The study found that indeed, the corner store is a good way of changing the valence of neighborhoods. While it was a small sample—44 residents—residents, in general, responded well to visual examples of retail uses in residential neighborhoods. They liked some uses better than others, preferring retail stores more often than bars, for example. While the survey wasn’t huge and was largely qualitative, it is still instructive about how to use the corner store to open up single family neighborhoods to more variety of use—and open our minds to the density that a corner store supports.
I didn’t completely agree with all the recommendations offered in the paper, like banning chain stores and limiting the number or frontage of stores. Those ideas seem like a recipe for half measures or preventing growth in the future if a particular business catches on. But here are some ideas I liked from the paper with some of my ideas mixed in:
- Start with what’s already there—most Northwest cities have corners that used to be corner stores or some kind of retail use. Reactivating those and other adjacent corners would be an ideal start. Neighborhoods would likely see this as value added, lighting up a space that hasn’t worked.
- Let the market drive the envelope—rather than limit the type, size, or location it ought to be up to the neighborhood and retailer to decide what’s needed and what might work. One neighborhood might want a Starbucks while another might want to support a new location of a local retailer from across town. Some neighborhoods might want a neighborhood bar while others would prefer a doughnut shop.
- Permit corner stores in single family neighborhoods—right now this would be considered an “up-zone,” and might be resisted. But if the two suggestions above are followed this could be seen as a real opportunity for reducing blight in some neighborhoods and a chance to support more community interaction.
Corner stores won’t solve all the challenges of absorbing growth, but they would be an ideal first step toward winning the hearts and minds of the most stalwart single family neighborhood “protectors,” often skeptical of change around their own homes. Housing projects, even when they have retail, often feel speculative and out of scale. Corner stores meet neighborhood needs close by, create street level activity, and can fit well with the surrounding neighborhood. There’s a raft of co-benefits too.

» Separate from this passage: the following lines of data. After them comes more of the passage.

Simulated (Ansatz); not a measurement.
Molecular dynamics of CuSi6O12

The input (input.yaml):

Corner stores can also serve to bring neighbors together in a public place, get them walking, save them gas money, keep money in local economies by supporting mom and pops rather than funneling it to national chains, etc. Part of the future of land use planning might not be inventing something new, but reintroducing something seen as part of the past. Corner stores could be one of those bridges between what we think was and what could be, providing an opportunity to legalize neighborhood density.